It took several more attempts. Often the birds flitted into the sky while Alvarenga was still several feet away, and once he touched a bird but felt its legs slip between his fingertips. Then he did it. “Before I thought about what to do, I had the bird’s neck in one hand and a leg in the other.” The trapped bird shrieked and fought. Wary of stories that wild birds aim for the eyeball, Alvarenga kept the thrashing bird—which he called a duck—at arm’s length until a short crack confirmed he had broken its neck. Examining the bird, Alvarenga decided to fillet it like a chicken. He sliced open the chest cavity and, after plucking the feathers one by one, peeled off the skin to expose a skinny carcass that seemed to have already been stripped of meat. What could you eat? All that effort for this? Alvarenga was disappointed his hunt had culminated with such a miserly harvest.
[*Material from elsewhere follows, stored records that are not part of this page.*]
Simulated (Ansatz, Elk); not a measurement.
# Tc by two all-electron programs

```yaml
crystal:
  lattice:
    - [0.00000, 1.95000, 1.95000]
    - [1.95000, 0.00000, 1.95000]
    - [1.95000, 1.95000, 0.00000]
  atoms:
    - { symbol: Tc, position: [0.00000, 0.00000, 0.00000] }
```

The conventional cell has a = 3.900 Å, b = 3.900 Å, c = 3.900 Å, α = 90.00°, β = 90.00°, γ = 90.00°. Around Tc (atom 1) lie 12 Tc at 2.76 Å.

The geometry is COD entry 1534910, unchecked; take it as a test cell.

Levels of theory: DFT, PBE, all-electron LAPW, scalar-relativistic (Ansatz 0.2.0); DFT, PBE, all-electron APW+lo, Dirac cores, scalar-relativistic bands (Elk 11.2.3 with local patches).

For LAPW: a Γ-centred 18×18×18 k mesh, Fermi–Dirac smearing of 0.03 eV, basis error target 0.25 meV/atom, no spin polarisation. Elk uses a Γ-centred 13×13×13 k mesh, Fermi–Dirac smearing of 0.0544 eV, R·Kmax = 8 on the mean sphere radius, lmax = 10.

An expert with a knife, Alvarenga felt like he was showing off as he cleaned the meager catch and laid out strips of glistening flesh. He added his only condiment—drops of seawater—onto strips warmed in the afternoon sun. He and Córdoba sat down to eat, if not enjoy, their first full meal since the flying fish. “In my mind, I prepared a feast with cilantro, onions and tomatoes,” said Alvarenga. He popped a sashimi-sized chunk of raw “duck” into his mouth and chewed with gusto.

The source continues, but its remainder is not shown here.